The books - classics such as JD Salinger's The Catcher in the Rye and Toni Morrison's Beloved - are part of a scavenger hunt hosted by the District of Columbia Public Library. (Courtesy photo)
The books - classics such as JD Salinger's The Catcher in the Rye and Toni Morrison's Beloved - are part of a scavenger hunt hosted by the District of Columbia Public Library. (Courtesy photo)

"Smut." "Anti-white." "Just Plain Filthy."

Over the past three weeks, residents and visitors to businesses and public libraries in Washington have been running across hidden-in-plain-sight books wrapped in black covers emblazoned with those words. But are they shocked? Quite the contrary. Many of them are thrilled.

The books - classics such as J.D. Salinger's The Catcher in the Rye and Toni Morrison's Beloved - are part of a scavenger hunt hosted by the District of Columbia Public Library. The hunt known as UNCENSORED - or on social media as #UnCensoredDC - has been going on all month in the lead-up to Banned Books Week. The celebration running from September 26 to October 1 is the creation of the American Library Association. It's meant to call attention to intellectual freedom issues - basically, the right to seek information from all points of view.

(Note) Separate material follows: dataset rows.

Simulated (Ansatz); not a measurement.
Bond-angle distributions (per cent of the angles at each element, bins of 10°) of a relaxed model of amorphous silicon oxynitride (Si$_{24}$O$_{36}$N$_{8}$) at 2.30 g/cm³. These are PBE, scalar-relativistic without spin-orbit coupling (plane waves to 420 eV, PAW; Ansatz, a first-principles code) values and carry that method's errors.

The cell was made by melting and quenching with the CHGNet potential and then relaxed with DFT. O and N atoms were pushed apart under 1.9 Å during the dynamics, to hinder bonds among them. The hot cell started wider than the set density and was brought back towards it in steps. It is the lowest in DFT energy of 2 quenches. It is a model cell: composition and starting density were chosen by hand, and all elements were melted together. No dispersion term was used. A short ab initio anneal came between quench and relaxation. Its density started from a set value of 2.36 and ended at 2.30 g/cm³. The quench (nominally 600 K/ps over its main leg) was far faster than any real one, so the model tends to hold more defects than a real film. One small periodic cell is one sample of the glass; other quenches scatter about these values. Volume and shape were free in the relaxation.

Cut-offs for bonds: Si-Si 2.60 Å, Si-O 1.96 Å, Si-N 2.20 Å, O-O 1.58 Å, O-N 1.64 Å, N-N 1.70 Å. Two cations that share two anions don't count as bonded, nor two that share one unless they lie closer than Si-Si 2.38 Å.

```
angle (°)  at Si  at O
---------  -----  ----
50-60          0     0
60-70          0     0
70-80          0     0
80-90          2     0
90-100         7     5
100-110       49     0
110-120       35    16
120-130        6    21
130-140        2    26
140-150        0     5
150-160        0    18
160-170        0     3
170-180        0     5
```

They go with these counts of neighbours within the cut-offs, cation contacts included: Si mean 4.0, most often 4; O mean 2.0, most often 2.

Linnea Hegarty, executive director at DC Public Library Foundation, says the scavenger hunt has been a success on its first outing. Organizers distributed about 400 copies of six historically banned books to area businesses and let staff members of those businesses decide where to hide them.

The idea is original to Washington, as far as Hegarty knows.

"We had been thinking about doing something to take our Banned Books Week celebration outside of the libraries and into our communities for several years but couldn't exactly figure out how to do it," she says. A library board member suggested, "'How do people get access to books that are banned? They slip them into covers that make them unrecognizable, then slip them to their friends under the table or some other surreptitious way, right?' And we thought, "That's it!"

She says players have really gotten into the game of finding copies of the banned books. If they find a book, they get to keep it.

"Apparently, there are folks who are trying to collect all six!" she says. "The enthusiasm and support for the campaign has been amazing."

Pokemon Go for book nerds

A Capitol Hill bookstore, East City Bookshop, has been stealthily placing copies of the books on shelves among the other books for sale. A restaurant, Zaytinya, will deliver one of the prizes if a patron orders one of its "banned book" cocktails. An antique store and a knitting-supply shop are participating as well.

Self-professed book nerds are tweeting photos of their finds, one saying "this is my version of Pokemon Go."

But why call attention to controversial books? Particularly in an urban environment like Washington, situations where a school or a public library is under pressure to remove a book from its shelves are rare.

But in more conservative communities, censorship of reading material can be more prevalent. "For us, this campaign - like Banned Books Week generally - is a way to bring attention to the fact that this DOES happen elsewhere, that we aren't past the days in this country where we have to worry about censorship," Hegarty says.

James LaRue, director of the American Library Association's Office for Intellectual Freedom, says there's a difference between someone challenging the inclusion of a book in a library collection and someone demanding it be removed from the shelves.

"A banned book is someone in authority saying yes, on the basis of this complaint, we are removing this book," he says. But a library may be a person's only access to that piece of literature. While the internet offers endless options for finding books online, LaRue notes that those options are useless to kids, teens, and adults who don't have the money to buy books.

Diverse influences

Young readers are a big part of the reason librarians say intellectual freedom is important. Diversity is the theme of the ALA's Banned Books Week this year, and LaRue says most of the books that are challenged are questioned because of diversity issues: ideas about race, sexuality, religion and disability, including mental health issues.

LaRue says it's exactly those things that young people may need to read about to make sense of themselves and their world. A teenager struggling with his or her sexual identity, he says, can go to a library and read about other people he or she may identify with. "Or, they can't find anything," LaRue says. "By suppressing this information, we're not helping anybody. In fact, we may be hurting the people who need it the most."Luckily, a sneaky little scavenger hunt that has taken hold in the U.S. capital is inspiring book lovers elsewhere to sing the praises of controversial books. Hegarty says she has heard of at least two other communities planning similar activities for next year.